Look at Your Shop’s Progress Over the Long Term
The here and now is not always a good indicator of where you stand as a company and the positive changes you are making.
About a year ago, I found myself very frustrated because our shop was not doing well. You see, we had to throw away an entire run of parts because an insert chipped. Despite how many times I have said to check the tools before we leave for the night because it is cheaper to change the insert than to rick a bucket of bad parts, we had forgotten to change the insert. It failed soon after we closed the doors.
I walked back to our scrap barrels and found dozens of parts piled up. Additionally, we had an assembly project that had been lingering for months, and the customer was calling, telling us to deliver the unit. Ouch.
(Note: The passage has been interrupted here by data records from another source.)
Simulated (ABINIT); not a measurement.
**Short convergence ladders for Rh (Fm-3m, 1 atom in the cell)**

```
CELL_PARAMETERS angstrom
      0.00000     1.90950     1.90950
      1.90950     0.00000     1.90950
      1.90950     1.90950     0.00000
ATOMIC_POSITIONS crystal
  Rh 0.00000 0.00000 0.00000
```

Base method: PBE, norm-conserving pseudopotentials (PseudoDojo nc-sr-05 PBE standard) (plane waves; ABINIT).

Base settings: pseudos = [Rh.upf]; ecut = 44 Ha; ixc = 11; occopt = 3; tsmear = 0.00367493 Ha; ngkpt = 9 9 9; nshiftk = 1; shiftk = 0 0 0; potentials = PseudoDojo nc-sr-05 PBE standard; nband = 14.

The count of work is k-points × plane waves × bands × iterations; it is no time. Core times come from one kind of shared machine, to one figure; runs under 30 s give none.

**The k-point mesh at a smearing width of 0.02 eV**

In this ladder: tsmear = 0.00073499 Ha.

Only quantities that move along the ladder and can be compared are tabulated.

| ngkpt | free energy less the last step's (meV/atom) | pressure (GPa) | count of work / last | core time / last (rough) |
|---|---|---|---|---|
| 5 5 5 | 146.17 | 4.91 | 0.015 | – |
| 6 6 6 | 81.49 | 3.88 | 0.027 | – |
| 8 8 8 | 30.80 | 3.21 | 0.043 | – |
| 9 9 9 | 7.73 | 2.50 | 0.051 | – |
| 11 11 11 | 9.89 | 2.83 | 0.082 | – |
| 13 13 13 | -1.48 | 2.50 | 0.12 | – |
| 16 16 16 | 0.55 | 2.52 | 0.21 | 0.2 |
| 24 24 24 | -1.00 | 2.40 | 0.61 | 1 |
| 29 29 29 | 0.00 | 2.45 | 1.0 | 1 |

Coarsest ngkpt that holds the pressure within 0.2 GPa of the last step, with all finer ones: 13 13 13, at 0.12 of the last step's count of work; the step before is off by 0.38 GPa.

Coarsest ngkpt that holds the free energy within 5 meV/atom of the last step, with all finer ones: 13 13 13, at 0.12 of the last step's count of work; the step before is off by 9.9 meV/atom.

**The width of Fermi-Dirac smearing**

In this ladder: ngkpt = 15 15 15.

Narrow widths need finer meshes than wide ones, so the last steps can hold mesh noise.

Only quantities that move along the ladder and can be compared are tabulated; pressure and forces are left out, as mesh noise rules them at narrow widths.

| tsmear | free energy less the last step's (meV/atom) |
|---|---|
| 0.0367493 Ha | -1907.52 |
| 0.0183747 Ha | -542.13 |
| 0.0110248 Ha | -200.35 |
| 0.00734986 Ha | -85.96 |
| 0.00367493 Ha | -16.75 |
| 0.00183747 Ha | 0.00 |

What was going on here? All of a sudden, it seemed like we couldn’t get out of our own way. Our scrap rates had spiked, deliveries were being missed, parts were being returned and our customers were complaining. Why couldn’t we seem to do even the basic things right? I was angry. First, we made bad parts that no one discovered, and then we shipped them out. To make matters worse, our new five-axis machining center, with a fancy robot and 35 pallet stations, was still sitting idle. We spent $1 million on a machine that was not running. Not only that, it hadn’t even been powered up since it was installed a year and a half ago.
At this point I was not happy. “Slow down, Tony,” I told myself. Maybe, just maybe, the problem was not in the shop, maybe it was me. Or, maybe it was the way I was looking at things. So, I decided to turn things around by not focusing on the negatives. Instead, I would look at the positives. I have always believed that it is important to look at the big picture even though it is easy to forget to practice what I preach. All the things I described above happened in a relatively short period of time. In order for me to see our situation with more clarity, I needed to look at things over for a longer period of time.
When I looked back at the situation a year later, I realized that we had significantly changed our customer base. We reduced our dependence on a major customer, and we worked to bring in customers from new industries. We developed our own parts washer and added it to our production line. We were continuing to work toward a change in ownership. We had employees step up and assume leadership roles when we lost our main programmer and engineer. Our workforce has been increasing, and we even hired a full-time Human Resources person to help fill the open positions as we continue to grow. What a difference a year can make.
During a recent conversation with Mike, the head of our lathe department, I asked, “Can you think back a year ago? Where were we, and what changes or improvements have we made since then?” He paused for a moment and reflected that we made two personnel changes within the lathe department during the past year. We also replaced one operator with another, which resulted in improved quality and reduced scrap. More recently, we added a young man who is “green,” but eager to learn.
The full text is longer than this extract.